I'm currently writing a script that is supposed to remove redundant data points from my graph. My data includes overlaps from adjacent data sets and I only want the data that is generally higher. (Imagine two Gaussians with an x offset that overlap slightly. I'm only interested in the higher values in the overlap region, so that my final graph doesn't get all noisy when I combine the data in order to make a single spectrum.)
Here are my problems:
1) The x values aren't the same between the two data sets, so I can't just say "at x, take max y value". They're close together, but not equal.
2) The distances between x values aren't equal.
3) The data is noisy, so there can be multiple points where the data sets intersect. And while Gaussian A is generally higher after the intersection than Gaussian B, the noise means Gaussian B might still have SOME values which are higher. Meaning I can't just say "always take the highest values in this x area", because then I'd wildly combine the noise of both data sets.

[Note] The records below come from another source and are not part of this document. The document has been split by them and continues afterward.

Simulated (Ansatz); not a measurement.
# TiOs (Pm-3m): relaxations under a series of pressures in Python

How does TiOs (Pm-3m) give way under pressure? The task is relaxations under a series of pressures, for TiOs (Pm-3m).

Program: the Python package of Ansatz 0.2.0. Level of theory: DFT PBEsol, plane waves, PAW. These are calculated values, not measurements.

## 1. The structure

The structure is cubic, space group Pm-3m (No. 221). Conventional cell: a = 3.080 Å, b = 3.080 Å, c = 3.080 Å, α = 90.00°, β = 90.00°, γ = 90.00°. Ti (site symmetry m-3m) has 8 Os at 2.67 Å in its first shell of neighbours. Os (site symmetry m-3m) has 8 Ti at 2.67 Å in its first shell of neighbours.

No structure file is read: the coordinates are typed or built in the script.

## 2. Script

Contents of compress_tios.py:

4) I have n overlaps of this type, so I need an efficient algorithm and all I can come up with is somewhere at O(n^3), which would be something like "for each overlap, store data sets into two arrays and for each combination of data points (x0,y0) and (x1,y1) cycle through until you find the lowest combination of abs(x1-x0) AND abs(y1-y0)"
As I'm not a programmer, I'm completely lost. I also wasn't able to find an algorithm for this problem anywhere - most algorithms assume that the entries in the arrays I'm comparing are equal integers, but I'm working with almost-equal floats.
I'm using IDL, but I'd also be grateful for a general algorithm or at least a tip what I could try. Thanks!